SPELL is a minimal, stack-based programming language created for The Skull CTF.

The language is defined by the following cryptic piece of Arduino code:

void spell() {

                  uint8_t*a,pc=16,sp=0,
               s[32]={0},op;while(!0){op=
            EEPROM.read(pc);switch(+op){case
          ',':delay(s[sp-1]);sp--;break;case'>':
         s[sp-1]>>=1|1;break;case'<':s[sp-1]<<=1;
        break;case'=':pc=s[sp-1]-1;sp--;break;case
       '@':if(s[sp-2]){s[sp-2]--;pc=s[sp-1]-1;sp+=
      1;}sp-=2;break;case'&':s[sp-2]&=s[sp-1];sp-=1;
      break;case'|':s[sp-2]|=s[sp-1];sp-=1;break;case
    '^':s[sp-2]^=s[sp-1];sp--;break;case'+':s[sp-2]+=
   s[sp-1];sp=sp-1;break;case'-':s[sp-2]-=s[sp-1];sp--;
   break;case'2':s[sp]=s[sp-1];sp=sp+1;break;case'?':s[
 sp-1]=EEPROM.         read(s[sp-1]|0        );break;case
  "!!!"[0]:             666,EEPROM              .write(s
   [sp-1]                ,s[sp-2]                );sp=+
    sp-02;               ;break;                 1;case
    "Arr"[               1]:  s[+               sp-1]=
    *(char*)            (s[+   sp-1           ]);break
      ;case'w':*   (char*)(     s[+sp-1])  =s[sp-+2];
        sp-=2;break;case+       'x':s[sp] =s[sp-1
           ];s[sp-1]=s[sp   +    -2];s[sp-2]=s[
            0|sp];break;    ;;    case"zzz"[0
             ]:sleep();"   Arrr  ";break;case
             255  :return;;  default:s  [sp]
              =+   op;sp+=    1,1   ;}pc=
               +    pc  +      1;      %>

}

This design is an hardware implementation of SPELL with the following features:

  • 32 bytes of program memory (volatile, simulates EEPROM)
  • 32 bytes of stack memory
  • 8 bytes of internal RAM
  • 8 I/O pins (uio)

Initially, all the program memory is filled with 0xFF, and the stack and data memory are filled with 0x00. The program counter and the stack pointer are both set to 0x00.

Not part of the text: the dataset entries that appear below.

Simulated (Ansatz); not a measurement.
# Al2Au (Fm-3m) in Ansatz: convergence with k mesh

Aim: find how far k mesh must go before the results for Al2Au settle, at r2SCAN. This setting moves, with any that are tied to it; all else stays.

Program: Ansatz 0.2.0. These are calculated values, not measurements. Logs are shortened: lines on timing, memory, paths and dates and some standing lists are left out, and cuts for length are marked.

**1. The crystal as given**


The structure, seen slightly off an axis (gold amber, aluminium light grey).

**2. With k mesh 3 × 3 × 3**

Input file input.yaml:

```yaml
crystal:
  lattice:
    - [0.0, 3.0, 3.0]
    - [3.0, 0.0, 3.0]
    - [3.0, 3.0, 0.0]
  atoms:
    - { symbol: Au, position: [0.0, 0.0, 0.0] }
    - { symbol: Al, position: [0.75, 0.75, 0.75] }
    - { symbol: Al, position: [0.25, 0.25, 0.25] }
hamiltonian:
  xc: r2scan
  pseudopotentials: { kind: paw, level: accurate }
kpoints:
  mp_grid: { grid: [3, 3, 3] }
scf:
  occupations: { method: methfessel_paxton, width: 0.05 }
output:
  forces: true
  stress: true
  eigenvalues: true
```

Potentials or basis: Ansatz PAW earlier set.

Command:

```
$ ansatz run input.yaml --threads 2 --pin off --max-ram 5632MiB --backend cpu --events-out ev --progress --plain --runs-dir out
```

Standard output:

To load a program or inspect the internal state, the design provides access to the following registers via a simple serial interface:

Address Register name Description
0x00 PC Program counter
0x01 SP Stack pointer
0x02 EXEC Execute-in-place (write-only)
0x03 STACK Stack access (read the top value, or push a value)

The serial interface is implemented using a shift register, which is controlled by the following signals:

Pin Type Description
reg_sel input Select the register to read/write
load input Load the selected register with the value from the shift register
dump input Dump the selected register value to the shift register
shift_in input Serial data input
shift_out output Serial data output

When load is high, the value from the shift register is loaded into the selected register. When dump is high, the value of the selected register is dumped into the shift register, and can be read after two clock cycles by reading shift_out (MSB first).

For example, if you want to read the value of the program counter, you would:

  1. Set reg_sel to 0x00 and set dump to 1
  2. Wait for two clock cycles for the first bit (MSB) to appear on shift_out.
  3. Read the remaining bits from shift_out on each clock cycle.

To write a value to the program counter, you would:

  1. Write the value to the shift register, one bit at a time, starting with the MSB.
  2. Set reg_sel to 0x00 and set load to 1.
  3. Wait for a single clock cycle for the value to be loaded.

Writing an opcode to the EXEC register will execute the opcode in place, without modifying the program counter (unless the opcode is a jump instruction).

The STACK register is used to push a value onto the stack or read the top value from the stack (for debugging purposes).

Data memory and I/O registers

The data memory space is divided into two regions:

Address range Description
0x00 - 0x07 General-purpose data storage (data memory)
0x20 - 0x5F I/O and control registers

Other addresses are unmapped.

The following registers are available in the data memory space:

Address Name Description
0x36 PINB Read the value of the portb pins, or toggle the output when written to
0x37 DDRB Set the direction of the portb pins (0 = input, 1 = output)
0x38 PORTB Write to the portb pins

For example, to toggle the value of the portb[2] (uio[2]) pin, you would write 0x04 to the PINB register.

How to test

To test SPELL, you need to load a program into the program memory and execute it. You can load the program by repeatedly executing the following steps for each byte of the program:

  1. Write the byte to the top of the stack (using the STACK register)
  2. Write the address of the byte in the program memory to top of the stack
  3. Write the opcode ! to the EXEC register

After loading the program, you can execute it by writing the address of the first byte in the program memory to the PC register, and then pulsing the run signal.

Test program

The following program which will rapidly blink an LED connected to the uio[0] pin. The program bytes should be loaded into the program memory starting at address 0:

[1, 55, 119, 1, 54, 119, 250, 44, 3, 61]

For a more complex test program, see the TT06 SPELL bringup script.

External hardware

None